HYPER-V(4) | Device Drivers Manual | HYPER-V(4) |
hv_vmbus
— Hyper-V
Virtual Machine Bus (VMBus) Driver
To compile this driver into the kernel, place the following lines in the system kernel configuration file:
device hyperv
device pci
The hv_vmbus
provides a high performance
communication interface between guest and root partitions in Hyper-V.
Hyper-V is a hypervisor-based virtualization technology from Microsoft.

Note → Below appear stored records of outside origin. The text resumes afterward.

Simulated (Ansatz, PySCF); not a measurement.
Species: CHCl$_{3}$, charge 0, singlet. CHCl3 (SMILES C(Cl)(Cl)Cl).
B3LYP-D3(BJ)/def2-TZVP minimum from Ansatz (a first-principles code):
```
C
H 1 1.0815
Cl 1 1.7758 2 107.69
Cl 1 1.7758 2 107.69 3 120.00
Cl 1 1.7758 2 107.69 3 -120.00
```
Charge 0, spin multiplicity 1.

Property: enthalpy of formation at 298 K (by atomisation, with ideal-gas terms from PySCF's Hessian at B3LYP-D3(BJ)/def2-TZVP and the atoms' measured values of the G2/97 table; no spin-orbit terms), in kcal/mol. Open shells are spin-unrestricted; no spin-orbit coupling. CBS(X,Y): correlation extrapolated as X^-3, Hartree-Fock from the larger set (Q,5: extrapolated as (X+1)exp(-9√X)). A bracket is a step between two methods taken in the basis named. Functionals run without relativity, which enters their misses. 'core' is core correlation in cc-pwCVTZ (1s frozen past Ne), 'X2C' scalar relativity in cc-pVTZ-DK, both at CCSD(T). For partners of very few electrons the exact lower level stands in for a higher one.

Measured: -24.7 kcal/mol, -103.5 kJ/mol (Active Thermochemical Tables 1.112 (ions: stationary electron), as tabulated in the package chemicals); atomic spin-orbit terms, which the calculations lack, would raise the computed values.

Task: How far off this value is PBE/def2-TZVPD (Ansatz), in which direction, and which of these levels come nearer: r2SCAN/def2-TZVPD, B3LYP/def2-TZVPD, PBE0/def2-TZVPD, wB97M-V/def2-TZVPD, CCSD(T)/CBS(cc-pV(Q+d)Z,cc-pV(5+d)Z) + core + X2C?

Hyper-V supports isolation in terms of a partition. A partition is a logical
unit of isolation, supported by the hypervisor, in which operating systems
execute.
The Microsoft hypervisor must have at least one parent, or root, partition, running Windows Server operating system. The virtualization stack runs in the parent partition and has direct access to the hardware devices. The root partition then creates the child partitions which host the guest operating systems.
Child partitions do not have direct access to other hardware resources and are presented a virtual view of the resources, as virtual devices (VDevs). Requests to the virtual devices are redirected either via the VMBus or the hypervisor to the devices in the parent partition, which handles the requests.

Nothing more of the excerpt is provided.